If you write software for your research, you have most likely had the experience of looking at your code and realizing it has become a tangled mess. Perhaps it has even gotten to the point where you, the original author, have a hard time remembering how all the pieces fit together. Don’t despair! This is perfectly natural in research software; it is just time to refactor.
What is Refactoring?
Code refactoring is the process of restructuring existing computer code without changing its external behavior in order to make it easier to understand, reason about, or extend. Much has been written about refactoring in software engineering and computer science. The term itself has been in use since at least the early 1990s, and the canonical reference, “Refactoring: Improving the design of existing code” by Martin Fowler, was published in 2001. Fowler even maintains a catalog of the specific types of code transformations that are considered refactorings. (Note that though I use the term “refactoring” in this post, the contents here also apply to a broader set of code cleaning and restructuring techniques that go beyond these atomic code transformations.)
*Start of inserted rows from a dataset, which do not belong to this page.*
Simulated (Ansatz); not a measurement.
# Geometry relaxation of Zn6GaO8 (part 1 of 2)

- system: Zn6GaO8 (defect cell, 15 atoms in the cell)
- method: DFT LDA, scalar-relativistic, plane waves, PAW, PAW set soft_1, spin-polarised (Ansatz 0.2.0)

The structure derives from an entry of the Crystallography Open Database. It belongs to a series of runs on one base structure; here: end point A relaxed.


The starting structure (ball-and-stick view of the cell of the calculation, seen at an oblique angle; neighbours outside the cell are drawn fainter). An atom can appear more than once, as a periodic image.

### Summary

Why Is Refactoring Important for Researchers?
On the surface, it can seem hard to justify spending time working on your code only to have it do the exact same thing at the end of the day. Imagine being a student and explaining to an advisor that you have produced no new results but rather have been spending your time making nebulous “improvements” to your code! However, such code restructuring is an investment that will make future development easier. The longer the lifetime of a piece of software and the more people that need to read and modify it, the more important refactoring becomes. In fact, I argue that computational scientists in particular should view refactoring as a valuable and even inherent part of research software development. There are two reasons for this:
- Scientists often don’t know what the code they are writing is supposed to do before they write it. For example, when reducing or modeling data, there may be peculiarities in the data that only become apparent after some analysis. The model or algorithm must then be improved to better describe the data or otherwise deal with the peculiarities. New requirements often mean that the way the code was originally structured is no longer optimal, and the code should be restructured rather than tacking on new functionality to an existing structure that wasn’t designed to handle it.
- Research software often implements novel algorithms or applies existing algorithms to new problems. Software readability is always important, but this aspect of research software makes readability paramount: the fine details of algorithm implementation are very often important, and unless you have very detailed documentation, the only way to understand exactly what the code is doing is by reading it. If you are working in a collaboration or publishing your code, maximizing understandability will pay dividends in the long term: other researchers will be more likely to reuse the code rather than throwing up their hands and starting over because they can’t understand it. Even if your future self is the only one who will read the code, it can be a good investment now to spend time improving readability so you don’t throw up your hands and start over.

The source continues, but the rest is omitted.